Artist Statement: Housing is a human right. For many communities of color, the issue of land and housing is one that dates back to over 500 years, beginning with the rape of Indian land by white colonizers, the theft of Mexican territories, the racist policies that prohibited black people from owning land.
Today, working class people of color are at the mercy of big business and corporate greed, which exploit the land for profit and destroy communities. The basic demand for community control of the land, which as set forth by our revolutionary predecessors, is still relevant to us today. The Figueroa Corridor in downtown Los Angeles is in a large battle with city redevelopers and big business over what is to be done with the land.
This poster is a tool to organize the community, because the power of images surpasses words. As a community artist, it is an honor for me to create this piece against gentrification.
www.favianna.com
Artist Statement: The theme was developed from the goal to serve as a dialogue for both the oppressor and the oppressed the developer/landlords and the resident tenants. I wanted to present illegal evictions as an un-American act in response to the often one-sided patriotism experienced today. The tenants in the silhouette are depicted as standing up to the developer, which is the looming large figure with the football head. He is, however, vulnerable in that he is being pulled by the figure representing "Justice and Dignity". Her roots are being eaten away by termites representing "indifference" and "greed."
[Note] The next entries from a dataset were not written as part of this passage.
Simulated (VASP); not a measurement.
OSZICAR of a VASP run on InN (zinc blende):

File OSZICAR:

Artist Statement: Brown and black fists join in community solidarity against corporate interests and specifically corporate control of affordable housing.
www.helveticajones.com
Artist Statement: An invasion of doorknobs gathering to resist displacement and eviction.
www.agitart.org
Artist Statement: Cliché Inversion takes the familiar cliché, "Mi Casa es Tu Casa," and flips it to now say, "Tu Casa es Mi Casa." This statement is the pigs spin in the phrase as he has scaled up a tree and kicked out its inhabitants (a small canary) and its unhatched siblings, with no regard to the fact that the birds were there first - to say nothing of the fact that in general, trees are homes to birds, even squirrels, but never pigs.
Symbolically, the pig with his football helmet represents the greed of capitalistic developers - specifically the powers that are behind the football stadium currently being proposed for downtown Los Angeles.
The hapless canary is both bewildered and angry at this hostile takeover. The canary represents the people who live in the proposed stadium site.